Taking a closer look, the Bing search results weren’t www.bing.com/search URLs, which are correctly blocked by Bing’s robots.txt file. They were coming from www.bing.com/entities/search. This pattern is not blocked, which is how the related URLs ended up indexed by Google. As for why those URLs are no longer indexed? Google may have noticed and pulled them.
But what are these /entities URLs? They seem to be a hybrid of map results and search results. Take a look, for instance, at this Bing search for [cable television seattle].
The first few listings (after the ads) are web results, with a map on the right. The link to “cable television” (circled above) is to an /entities page.
Scrolling down below the fold are local listings and a link to “see all business listings”, also a link to the /entities page, followed by more web results.
That /entities pages is slightly different from the regular web search results (a larger map, more local listings, web search results above or below the business listings, and yet not exactly like the Bing Maps page. A “Local” tab is highlighted (which isn’t an available tab in the regular web search or Maps search).

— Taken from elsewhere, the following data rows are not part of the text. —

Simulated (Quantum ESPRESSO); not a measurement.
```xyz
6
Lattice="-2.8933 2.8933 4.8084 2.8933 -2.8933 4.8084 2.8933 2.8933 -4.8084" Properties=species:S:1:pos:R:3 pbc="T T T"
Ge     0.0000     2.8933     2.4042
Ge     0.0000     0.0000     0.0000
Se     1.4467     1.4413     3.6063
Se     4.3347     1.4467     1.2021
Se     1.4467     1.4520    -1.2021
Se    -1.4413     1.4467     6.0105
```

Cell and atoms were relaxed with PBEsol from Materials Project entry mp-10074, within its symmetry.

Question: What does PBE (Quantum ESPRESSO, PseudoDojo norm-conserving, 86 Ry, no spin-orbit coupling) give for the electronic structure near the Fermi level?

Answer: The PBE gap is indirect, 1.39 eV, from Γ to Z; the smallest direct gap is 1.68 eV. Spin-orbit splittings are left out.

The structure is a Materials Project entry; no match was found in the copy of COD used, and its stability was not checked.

For reference, here are the web results at the bottom of the page (missing from the regular maps results page).
Arguably, these pages are basically Bing search results, which Google doesn’t want to index. As Google notes in their webmaster guidelines:
“Use robots.txt to prevent crawling of search results pages or other auto-generated pages that don’t add much value for users coming from search engines.”
Google wants to send searchers to an answer, not to more search results (for that matter, that’s what Bing wants to do too). Google (and not to make it weird or anything, but by Google I mean, in part, me) started talking about this back in 2007. In this case, Bing hasn’t yet added /entities to their robots.txt file, but Google appears to have removed the pages (and fairly quickly; yesterday, over 30,000 URLs were indexed). Google has noted before that they may remove these types of pages from their index if the pages don’t provide additional value beyond the aggregation of listings.
How do you add value to search results pages? Give the user a reason to visit that page first. Do the Bing pages do that? The yellowpages.com listing just above where the www.bing.com/entities result was is still there. Isn’t it a search results page too?
It’s hard to say. Both pages include data beyond the web listings, including address, phone number, and ratings.
The question of how to add value to these types of pages is an ongoing challenge and it’s clearly a work in progress for search engines too.